E.T. the Extra-Terrestrial (Atari 2600) – Released Dec. 1982: Wiki Link
Notable Film Release: The Last Unicorn – Starring Alan Arkin, Jeff Bridges, Mia Farrow, Angela Lansbury, and Christopher Lee
*Click here to watch the trailer*
Notable Album Release: Bob Seger & The Silver Bullet Band – The Distance
*Click here to listen to album*
While Streets of Rage 2 could arguably be one of the greatest video games of all time, E.T. is, without a doubt, one of the worst video games of all time. E.T. was one of the biggest films of 1982, debuting in June and sitting in the top ten for most of, if not all of, its time in theatres. Hell, even the week this game came out, E.T. was still the number one movie in America (followed by a re-release of The Empire Strikes Back). Having a licensed video game tie-in was a given, with everyone at Atari and Universal seeing dollar signs. To claim the license Atari would have to pay a hefty sum, around $25 million (close to $70 million in 2022), but they anticipated they would make that money back, and then some. They were wrong.
With the rights won on July 27th of 1982, Atari tasked one of the designers, Howard Scott Warshaw, to develop the game. There was one other thing too, Steven Spielberg had personally asked for Warshaw to be made designer based on his work on Yars’ Revenge and the Raiders of the Lost Ark video game. Warshaw was told that he needed to have the game fully completed by September 1st, a mere 36 days away. Typically, a game would take roughly a year to develop, Warshaw was asked to do it in a little over 1/12th of the time. For a game based on one of the biggest films in cinema history, this was a tall order.
Knowing that the task at hand was monumental, and would likely consume Warshaw’s life for five weeks, Atari paid him $200k and set up an all expenses paid vacation to Hawaii. Warshaw was excited to take on the challenge and hoped to make a unique game that was unlike anything people had seen before. After coming up with some initial concepts, Warshaw would fly in a private jet to Los Angeles on a regular basis to meet with Spielberg and discuss ideas for the game.
Warshaw’s big idea was to put players into a six sided world in which they would float around as E.T., collecting items to build the device that would allow him to “phone home”. Like the film, the primary antagonists were adults, chasing E.T. as we attempts to gather supplies. Now, where were these supplies, you might ask? They were in pits; massive, massive pits. Players would guide E.T. into these pits, hoping that, by some miracle, it would contain one of the items they needed. However, getting out of the pits were almost impossible due to poor controls and technical limitations.
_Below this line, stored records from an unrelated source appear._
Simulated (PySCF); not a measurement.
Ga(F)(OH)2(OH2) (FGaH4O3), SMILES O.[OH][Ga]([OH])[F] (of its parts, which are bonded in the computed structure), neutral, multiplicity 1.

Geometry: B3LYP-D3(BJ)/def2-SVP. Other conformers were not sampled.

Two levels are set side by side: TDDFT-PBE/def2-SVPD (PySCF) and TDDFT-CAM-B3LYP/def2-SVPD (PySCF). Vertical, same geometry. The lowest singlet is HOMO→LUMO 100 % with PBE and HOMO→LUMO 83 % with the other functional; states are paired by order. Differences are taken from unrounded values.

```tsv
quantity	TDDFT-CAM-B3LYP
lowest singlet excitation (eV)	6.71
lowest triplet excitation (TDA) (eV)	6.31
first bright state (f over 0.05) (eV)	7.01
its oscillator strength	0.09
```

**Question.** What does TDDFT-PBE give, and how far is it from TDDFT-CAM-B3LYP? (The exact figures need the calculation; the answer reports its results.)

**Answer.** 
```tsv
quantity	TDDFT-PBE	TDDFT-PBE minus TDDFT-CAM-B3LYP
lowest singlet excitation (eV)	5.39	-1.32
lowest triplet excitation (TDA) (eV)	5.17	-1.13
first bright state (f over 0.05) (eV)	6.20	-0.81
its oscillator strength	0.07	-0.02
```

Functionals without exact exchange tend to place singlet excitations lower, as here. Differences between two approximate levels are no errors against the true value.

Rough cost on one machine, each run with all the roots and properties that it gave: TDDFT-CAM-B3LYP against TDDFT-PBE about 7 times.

During the first meeting with Steven Spielberg, Warshaw gave him the run down of how the game would work and what he envisioned to be the overall goal. Spielberg seemed to have a puzzled look on his face and basically said “Can you make it more like Pac-Man“? Warshaw took didn’t agree with this idea, stating that doing a Pac-Man clone would be highly derivative and not capture the sentimentality and adventure of the film. In retrospect, Warshaw wished he would have listened to Spielberg.
With very little time to develop the game and get it into the market, Atari forego any kind of public testing of the game. They seemed to know that the game wasn’t very good, however they were confident it would still be a massive success as their port of Pac-Man sold phenomenally well despite the scathing reviews. Anticipation for the game was very high before release, something along the lines of what you might expect for a new Grand Theft Auto or Zelda game. When it released, E.T. sold over 1 million copies on the first week, with another 2.5 million sold by the end of 1982. However, over 600,000 copies would be returned to Atari by retailers, claiming that the game just wasn’t moving units.
Yes, the schoolyard talk had begun, kids hated E.T.. The game was confusing, poorly programmed, hard to control and, most of all, not fun. The concept of jumping into a hole, then climbing out of the hole, then jumping into another hole, then climbing out of that hole, over and over and over was beyond banal and bordered on an exercise in masochism. E.T. was truly awful and soured A LOT of parents on video games, leading to the great video game crash of 1983, which we’ll discuss in greater detail next Christmas (see you then).
Despite its notorious reputation, E.T. is still seen as one of the most important video games ever made. It was one of the earliest films to be adapted into a video game and set a kind of “shit quality” standard for all movie tie-in games to come. Warshaw doesn’t seem to have many regrets about making E.T., and is proud of the work he did in such a short amount of time. He also takes solace in that he sits at both ends of the video game spectrum, having created one of the greatest games of all time (Yars’ Revenge) and on of the worst of all time (E.T.), I’m sure the paycheck didn’t hurt either. This would, however, be Warshaw’s last video game as he would leave Atari following the 1983 crash, leaving behind an unfinished title, Saboteur. Warshaw is not shy about his work in video games, often appearing in retrospective documentaries and at various video game exhibits in museums around the world.
As for the fate of E.T., well, the rumor was that Atari had made far too many copies of the game and, based on the poor reception, had buried them deep underground at a landfill in New Mexico. This rumor became one of the all time great urban legends in video games, so much so that a documentary film crew went to the landfill where these cartridges were supposedly buried. After three hours of digging the crew struck plastic gold, finding a variety of games, including E.T. It turns out that after Atari shut down its Texas manufacturing plant, they took over 700k unsold games to the landfill and buried them, with only a small percentage being copies of E.T. Only 1,300 games were excavated due to permit and time limitations, with 700 given to the city of Alamogordo to sell, 100 given to the film companies who financed & produced the film, and 500 given to the Smithsonian.
You might be thinking about playing this game, well don’t. It’s terrible, just terrible, and you have so many other things you could be doing with your life like eating a sandwich or clipping your fingernails. Still, if you do somehow still want to give this a try, well, your only option is emulation. There’s no legal way to play E.T., though you could call up the city of Alamogordo and see how much their landfill copies are going for.